Possible bug in oniguruma, not 64-bit clean?

I have a ruby script that uses some oniguruma features. It works on
this setup:
FreeBSD
32-bit intel
ruby 1.8.5 (2006-08-25) [i386-freebsd4]
ruby compiled from the FreeBSD port, with oniguruma support
It does not work on this setup:
Linux
x64
ruby 1.9.0 (2007-05-07 patchlevel 0) [x86_64-linux]
I suspect that the bug may be a problem with code in oniguruma that’s
not 64-bit clean. Unfortunately, it’s been difficult for me to trim
this down to a minimal example that demonstrates the bug. What seems
to happen is that oniguruma evaluates a certain regex repeatedly, but
at some point (possibly after hundreds of evaluations), it overwrites
the first 8 bytes of the regex expression with nulls. Here’s what the
source code looks like:

tex.split(/\(?:begin|end){#{x}}/).each { |m|

Here’s the error:

…/translate_to_html.rb:479:in `block in handle_tables’: unmatched
close parenthesis: /\000\000\000\000\000\000\000\000in|end){tabular}/
(RegexpError)

Notice how the source code quoted in the error message is not the same
as the actual source code. I’m imagining C code something like this.
(Pardon me if my C syntax is incorrect – I’m rusty.)
typedef struct {
char *a;
char *b;
char s[];
} regex_t;
regex_t *p;
p = malloc(…);
strcpy(((char *) p)+8,string); // incorrectly assuming 4-byte
pointers
p->b = NULL; // overwrites the first 8 characters of s[]
Of course the real C code inside the oniguruma implementation would have
to be a lot more complex than this, or else the error would be easier
to reproduce, and would not occur seemingly randomly, after hundreds of
evaluations. I’m guessing that the error occurs because my regex
includes the interpolated string #{x}, which would cause the regex
object to get recreated every time the value of x changes.
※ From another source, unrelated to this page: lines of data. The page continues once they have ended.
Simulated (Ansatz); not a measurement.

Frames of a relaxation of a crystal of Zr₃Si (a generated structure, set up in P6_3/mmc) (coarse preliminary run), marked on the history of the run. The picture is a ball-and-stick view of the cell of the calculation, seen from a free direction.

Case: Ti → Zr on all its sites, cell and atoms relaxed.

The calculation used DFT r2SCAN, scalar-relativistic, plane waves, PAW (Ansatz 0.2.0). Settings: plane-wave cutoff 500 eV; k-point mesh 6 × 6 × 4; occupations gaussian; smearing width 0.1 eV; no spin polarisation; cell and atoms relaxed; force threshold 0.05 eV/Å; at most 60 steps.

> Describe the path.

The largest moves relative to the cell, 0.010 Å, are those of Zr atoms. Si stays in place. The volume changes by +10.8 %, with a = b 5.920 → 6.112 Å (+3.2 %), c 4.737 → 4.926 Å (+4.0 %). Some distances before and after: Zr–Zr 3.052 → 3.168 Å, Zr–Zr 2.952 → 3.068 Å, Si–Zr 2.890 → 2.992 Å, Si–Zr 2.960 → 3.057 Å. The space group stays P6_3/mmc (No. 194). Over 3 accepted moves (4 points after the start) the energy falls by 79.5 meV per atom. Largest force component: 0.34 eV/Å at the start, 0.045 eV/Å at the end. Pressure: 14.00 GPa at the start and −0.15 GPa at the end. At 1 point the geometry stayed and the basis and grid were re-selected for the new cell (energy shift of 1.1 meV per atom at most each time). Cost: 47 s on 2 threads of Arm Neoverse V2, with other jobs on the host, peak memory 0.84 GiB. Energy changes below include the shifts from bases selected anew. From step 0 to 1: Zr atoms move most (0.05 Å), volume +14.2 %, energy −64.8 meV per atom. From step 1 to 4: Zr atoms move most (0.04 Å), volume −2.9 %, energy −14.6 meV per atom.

I would be willing to put more effort into trying to make a short,
reproducible example of the bug, if people on this group thought it
would be helpful. However, I’ve already put ~8 hours into trying to
make a short test case, and just haven’t had any luck. I thought that
maybe if I posted here, the folks who work on the oniguruma code might
look at my post and say, “Oh, I can imagine how such a bug would occur.
I’ll review the relevant part of the code.”

On 6/11/07, Ben C. [email protected] wrote:

I suspect that the bug may be a problem with code in oniguruma that’s

 char s[];

object to get recreated every time the value of x changes.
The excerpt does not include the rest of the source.